I received my acceptance into Santa Clara a few months after most freshmen received their results. When I saw my congratulatory letter, I was ecstatic! I immediately started planning my travel, my classes, and of course, my housing. Unfortunately, by the time I submitted my housing application, all the dorms were already booked. My first instinct was to panic. My mind was over pouring with questions—where would I live? Who would I live with? How expensive would rent be?
After taking several deep breaths, I assessed my options. I knew that Santa Clara offered some school-owned off-campus housing options. I’ve heard only positive things about the Villas, a set of gated and secure townhouses that are located near SCU’s baseball stadium. I was also aware that the university had recently increased efforts to buy houses surrounding the school. These houses are marked by signs outside announcing that they are school property. Unfortunately, villas were only open to juniors and seniors, and most of the houses had already been leased. After all, finding a house to live in is something that is usually planned during the prior academic school year, not weeks before the first day of class.
Thankfully, the Santa Clara University website was very helpful. I was able to find a list of rental listings that were still available, and I found a number of houses that fit what I was looking for. The list included the contact information of the owner of the house, images of the rooms, the monthly rental fee, and the house’s proximity to the campus. When I visited the Housing Office on campus, the assistant present made an extra effort to help me find the right place for me. Days later, I moved into a solo apartment that was a ten-minute walk from school.
Of course, there was more to do! Believe it or not, finding a place to live isn’t the most difficult part of off-campus housing. I needed to weigh the costs and benefits of renting or buying furniture, hire a handyman to assemble the furniture, and apply for insurance and Wi-Fi. I’ll be the first to admit that the first few days of my move-in were hectic. While I was setting everything up, some doubts still nagged at the back of mind. I worried that I wouldn’t be able to live on my own, especially since I’ve lived with my family back in the Philippines my entire life.

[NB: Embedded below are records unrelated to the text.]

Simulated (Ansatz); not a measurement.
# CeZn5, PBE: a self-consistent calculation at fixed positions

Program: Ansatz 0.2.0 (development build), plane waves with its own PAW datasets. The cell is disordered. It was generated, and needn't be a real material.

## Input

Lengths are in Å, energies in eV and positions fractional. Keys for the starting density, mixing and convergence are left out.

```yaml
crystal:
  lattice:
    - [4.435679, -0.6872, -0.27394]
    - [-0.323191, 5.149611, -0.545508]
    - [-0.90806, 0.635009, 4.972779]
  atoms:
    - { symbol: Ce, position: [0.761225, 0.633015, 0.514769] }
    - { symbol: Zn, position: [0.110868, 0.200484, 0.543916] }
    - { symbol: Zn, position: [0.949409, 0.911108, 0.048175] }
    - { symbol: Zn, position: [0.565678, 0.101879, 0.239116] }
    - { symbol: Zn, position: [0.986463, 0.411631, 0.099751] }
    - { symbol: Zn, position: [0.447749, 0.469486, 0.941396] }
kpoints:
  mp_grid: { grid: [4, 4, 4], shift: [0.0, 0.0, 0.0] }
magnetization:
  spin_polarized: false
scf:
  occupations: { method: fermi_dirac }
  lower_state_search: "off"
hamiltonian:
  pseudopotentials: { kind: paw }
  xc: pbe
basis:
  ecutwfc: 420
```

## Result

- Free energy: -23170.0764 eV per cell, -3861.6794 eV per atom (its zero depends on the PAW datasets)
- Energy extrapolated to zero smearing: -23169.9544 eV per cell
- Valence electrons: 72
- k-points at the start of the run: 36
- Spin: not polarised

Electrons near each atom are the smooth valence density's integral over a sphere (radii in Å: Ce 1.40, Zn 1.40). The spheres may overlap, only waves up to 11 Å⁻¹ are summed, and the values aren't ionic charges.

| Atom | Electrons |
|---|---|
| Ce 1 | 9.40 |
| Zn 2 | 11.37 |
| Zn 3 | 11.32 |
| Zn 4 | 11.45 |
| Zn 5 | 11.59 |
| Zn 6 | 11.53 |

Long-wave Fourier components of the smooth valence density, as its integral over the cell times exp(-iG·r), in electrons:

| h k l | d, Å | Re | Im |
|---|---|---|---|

Seven months later, I can say that living off-campus is an experience that I would recommend to any student. I’ve learned how to be more responsible by being on top of all my bills, how to cook for weekends I didn’t feel like going to Benson for breakfast, and even how to kill the occasional spider. Living off-campus is a significant step in becoming a more capable adult, and I think it’s an option that all students should consider, even during sophomore year.